Are you using LinkedIn, Plaxo, Orkut, or one of the umpteen contact management or Six-Degrees of Kevin Bacon-like business card exchanges? If there's someone you need an introduction to through someone else you know, chances are pretty good that you know the right people to make that introduction happen.
Written by David Berlind, Inactive

Are you using LinkedIn, Plaxo, Orkut, or one of the umpteen contact management or Six-Degrees of Kevin Bacon-like business card exchanges? If there's someone you need an introduction to through someone else you know, chances are pretty good that you know the right people to make that introduction happen. Provided everyone keys their information into solutions like LinkedIn,  the online referral network can find what essentially amounts to the shortest distance between two points: the least number of people (and who they are) that you need in order to get that introduction made. 

Plaxo is different from LinkedIn (but a lot like Accucard) in that it's primary purpose is to let your contacts use Plaxo's online service to manage their own contact information for you.  Then, much the same way FusionOne works, the information is not only available to you through your Outlook address book, but also to your mobile devices.  Currently however, despite its users requesting the feature, Plaxo doesn't do the sort of referral networking that LinkedIn does.   According to a company spokesperson, it doesn't plan to either.

One place where many (but not all) of these services overlap is in the way that contact information is automatically propagated.  If you and I keep each others' contact information in our address books and both of us are active members of Plaxo or LinkedIn who keep our contact information current, then there's nothing either of us needs to do to keep each other's contact information current.  If I change my phone number, that information propagates to you automatically. 

There's a labor-related incentive to joining these networks.  If I join Plaxo, then I just have to maintain my contact information in one place and all the other Plaxo members can link to it.  If I don't, then for every Plaxo user that wants me in their electronic Rolodex, those users have to send me an e-mail that connects me to an online form (on Plaxo's site) where I can must enter all of my personal contact information over and over and over again (auto-complete in my browser helps, but here's a thought for you browser programmers: how about a "autoFORMcomplete" feature for every time it sees exactly the same form?)

But there's some dark sides to this electronic business card ecosystem. 

First, it's very much like the instant messaging ecosystem where I'm not exactly crazy about having to run four separate instant messaging clients -- Yahoo's, AOL's, Microsoft's, and now Skype (as a part of its VoIP solution) -- on my PC at the same time.   I have to do this because not everybody I want to send an instant message to is on one service.  I've got plenty on each one (and the last thing I wanted to see was yet another from Google). 

My PC is screwed up enough and somehow gets even more screwed up every time I add more software to it.  So, my preference is to keep the software packages I must install (and Web sites I have to visit) down to a minimum.  But with some of my contacts using LinkedIn and others using Plaxo and still others on Accucard (only one is on Orkut), I'm worried about heading down the same rathole as more of my contacts begin to use these and other services like them.  I want the services.  But not the complexity of having to connect to twenty of them or install their software (both LinkedIn and Plaxo require downloads for seamless integration with Outlook).   My preference is to use just one.

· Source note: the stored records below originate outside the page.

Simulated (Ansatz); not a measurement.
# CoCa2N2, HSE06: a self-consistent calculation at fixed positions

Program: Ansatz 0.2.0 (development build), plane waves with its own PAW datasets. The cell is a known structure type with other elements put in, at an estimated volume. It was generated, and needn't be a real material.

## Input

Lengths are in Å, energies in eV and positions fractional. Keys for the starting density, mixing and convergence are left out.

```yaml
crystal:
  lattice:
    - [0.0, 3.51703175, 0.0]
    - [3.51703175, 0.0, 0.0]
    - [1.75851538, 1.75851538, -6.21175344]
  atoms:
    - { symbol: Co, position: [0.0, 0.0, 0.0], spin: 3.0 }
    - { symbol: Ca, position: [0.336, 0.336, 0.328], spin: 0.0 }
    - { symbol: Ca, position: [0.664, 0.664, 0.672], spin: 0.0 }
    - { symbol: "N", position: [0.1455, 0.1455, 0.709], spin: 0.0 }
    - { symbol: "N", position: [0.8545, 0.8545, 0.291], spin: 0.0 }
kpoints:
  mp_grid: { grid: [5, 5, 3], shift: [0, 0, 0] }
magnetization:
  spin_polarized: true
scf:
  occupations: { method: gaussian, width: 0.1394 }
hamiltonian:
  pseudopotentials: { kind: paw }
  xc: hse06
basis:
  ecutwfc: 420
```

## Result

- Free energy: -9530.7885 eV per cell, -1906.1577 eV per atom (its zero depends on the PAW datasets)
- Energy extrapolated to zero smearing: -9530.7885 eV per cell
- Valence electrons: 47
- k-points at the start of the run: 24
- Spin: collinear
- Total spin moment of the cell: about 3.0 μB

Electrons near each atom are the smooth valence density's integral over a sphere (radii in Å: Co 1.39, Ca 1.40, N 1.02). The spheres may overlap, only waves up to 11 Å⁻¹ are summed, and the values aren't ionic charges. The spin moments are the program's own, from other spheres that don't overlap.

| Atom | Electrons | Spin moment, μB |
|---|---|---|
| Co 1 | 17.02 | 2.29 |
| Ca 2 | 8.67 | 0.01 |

Second, because these services use e-mail as the invitation mechanism (when I indicate that I want you to be a part of my network, the service sends you an e-mail invitation), I wish the e-mails would contain much more information about the person who issued the invitation than they do.  Today, I can tell who it is.  But I have to work a little bit harder to find out the rest and even then, I can't find out everything.  For example, I'm really bad with names.  Often, when I get an invitation, I have no idea whether I've already met the person or not, or if they're just cold calling me (sort of a form of spam, if you ask me).  

If I had one request, it would be to include a bullet list in the invitation that tells me why I'd want to accept it.  Who are you? Who do you work for?  How do I know you (if I know you)?  Why do you want link our business cards? Absent of this information (or, if I have to work to get to it), I'm much less incented to accept the invitation.  The last thing I want is a Rolodex that's populated with a bunch of people that I don't know.

Today, if I had to go with just one, I think I'd have to apply what I call the "eBay rule."  The eBay rule works like this:  if you have something to sell online and you want to get the most money for it, where's the best place to go?  Answer: The place with the most buyers.  That's eBay.  Likewise, if I'm looking to buy a part for my bicycle -- a pair of Shimano Dura-Ace pedal for example -- then I also know that the best place to go is where all the sellers are: eBay (sidebar: to all you start-up specialists and VCs, I know how to give other e-commerce exchanges a fighting chance against the eBays and Amazons of the world, but it would take millions of dollars).  

The eBay rule is about the easiest way to connect with as many people possible.  You go where the biggest clumpings are and, in eBay's case, nothing I know of comes close for most product types (used books, for example, will probably do much better on Amazon).  Likewise, with business card exchanges, the various services, maybe it's the coterie I keep, but my sense is that LinkedIn is winning.  By far, the majority of the connection invitations I get come from users of LinkedIn. It's probably double or triple the number of invitations I get from Plaxo which runs a distant second place.  As a result, I recently became more engaged with LinkedIn.  Not only did I start sending invitations out for the first time (until then, I was just responding to them), I actually used the service to find the shortest path between me and someone I needed an introduction to. The person I wanted to meet was three degrees away from me and, as such, only required the involvement of two intermediaries who knew each other.  One of those intermediaries is someone I know well.  The other, as it turned out,  is the executive assistant to the person I wanted to meet.  I had no idea it was such a small world.  Now, thanks to LinkedIn, I do.